I should know better than to blog about anything to do with politics, but I just cannot help it. Two things hit my radar screen recently that prompt this irrational, and probably ill-advised outburst.
I have always struggled with the concept and the reality of labor unions. When I was in high school I worked in a supermarket and was a member in good standing of the Retail Clerks Union International. I did not like being a member of the union and would have declined membership if it had not been so soundly “encouraged” by my fellow employees and even my manager. There was a good amount of pride in being 100 percent.
The union did give me 15 cents an hour better wages than the guys who worked down the strip center from me at the non-union Winn Dixie, so there was a benefit, even to a part-time kid. When I completed my training for a tour in the Florida Air National Guard I returned to the store and soon became “management.” I had to work a lot of hours but paid no more union dues.
At that time there was another union operating in the stores, the Amalgamated Meat Cutters. All things considered, it was not difficult managing with the two unions but the meat cutters’ rules could be pretty onerous. If I got caught rearranging steaks in a refrigerated display, I could expect a visit from the meat union’s agent. He usually came with two of his, let’s just say, “large” associates. I stupidly refused to ever be intimidated by them (chalk that up to my youth and inexperience).
Nearly a decade after I left the retail business for the good life in roofing, the two unions merged to form United Food and Commercial Workers. The concept of a labor union seems fair enough. It is easy to understand why hundreds, even thousands of workers need to band together to ensure decent pay and safe working conditions. It is logical that a company would do well operating in an environment where the expectations of its workforce were crystal clear and they do not have to negotiate with each individual. Unions, I have always thought, should provide training and other support that companies often cannot or will not provide.
In other words, in my perfect unionized workplace, the workers are compensated and otherwise treated fairly and the company looks to the union to bring in great workers and help keep them trained and happy with their work. This should provide a productive and competitive workplace. OK, so it has not always been a marriage made in heaven, but the concept is not all that bad.
What bothers me about unions (at least my perception of them) is their attitude. Their several pushes at the federal level are all aimed at forcing their will on both business and their workers. That seems like a bully’s response to the problem of shrinking membership rolls. Their stock is way down from the glory days and is poised to retract even further. Just to be fair, firms that contract with labor unions have not always been squeaky clean in their dealings with their unions and fight nearly any governmental initiative that would favor unions.
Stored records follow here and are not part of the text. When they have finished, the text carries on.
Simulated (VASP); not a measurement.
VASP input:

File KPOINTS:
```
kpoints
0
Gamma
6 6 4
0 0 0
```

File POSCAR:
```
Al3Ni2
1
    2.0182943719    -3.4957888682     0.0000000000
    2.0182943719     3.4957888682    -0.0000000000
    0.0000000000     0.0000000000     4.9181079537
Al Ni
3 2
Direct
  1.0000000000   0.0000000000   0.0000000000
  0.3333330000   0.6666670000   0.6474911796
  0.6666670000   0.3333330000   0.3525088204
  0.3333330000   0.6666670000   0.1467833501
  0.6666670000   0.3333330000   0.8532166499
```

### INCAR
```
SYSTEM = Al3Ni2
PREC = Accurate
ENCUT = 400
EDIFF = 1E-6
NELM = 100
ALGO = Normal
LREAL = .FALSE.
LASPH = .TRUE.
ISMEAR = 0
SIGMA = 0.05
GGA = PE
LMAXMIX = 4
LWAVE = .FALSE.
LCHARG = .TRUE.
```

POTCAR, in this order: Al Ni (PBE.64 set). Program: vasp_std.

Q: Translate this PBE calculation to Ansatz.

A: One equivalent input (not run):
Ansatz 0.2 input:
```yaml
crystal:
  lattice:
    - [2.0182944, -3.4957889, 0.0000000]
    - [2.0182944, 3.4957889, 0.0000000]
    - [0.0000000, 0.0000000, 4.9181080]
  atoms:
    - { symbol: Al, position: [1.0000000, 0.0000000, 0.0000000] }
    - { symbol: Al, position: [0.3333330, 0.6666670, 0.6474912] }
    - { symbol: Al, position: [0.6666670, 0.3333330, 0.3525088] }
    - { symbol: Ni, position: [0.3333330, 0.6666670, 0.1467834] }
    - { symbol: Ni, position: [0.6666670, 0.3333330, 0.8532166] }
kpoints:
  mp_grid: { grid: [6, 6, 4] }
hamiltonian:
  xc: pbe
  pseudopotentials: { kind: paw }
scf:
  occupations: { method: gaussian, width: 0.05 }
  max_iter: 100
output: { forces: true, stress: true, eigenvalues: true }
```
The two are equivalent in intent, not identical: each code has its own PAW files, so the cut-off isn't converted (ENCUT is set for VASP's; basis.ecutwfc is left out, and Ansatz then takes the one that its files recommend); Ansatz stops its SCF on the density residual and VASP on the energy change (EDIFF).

Recently a couple of municipalities in California rolled back pension benefits for their employees. Around the same time the governor of Wisconsin survived a recall vote that was staged primarily by public employee (and other) unions. I think it is about time there was a little pushback. Maybe backlash is the better word, but it appears that folks are upset at the entitlement mentality of public servants and their unions. The rest of us are all out here working our you-know-what’s off and many of us have taken pay cuts and lots of folks have no work at all, but we are expected to keep paying our (public) employees as if nothing is amiss.
I think unions would be just fine if they would return to their roots. They simply must change if they are going to survive. The notion that firms they deal with can realistically provide “job security” as part of their contract is nonsense. How can they guaranty any particular level of business over broad periods of time? Likewise, firms that negotiate with unions who have been willing to sign suicide pacts promising benefits for life need to wake up. That includes the federal, state, and municipal governments (the nation’s largest employer).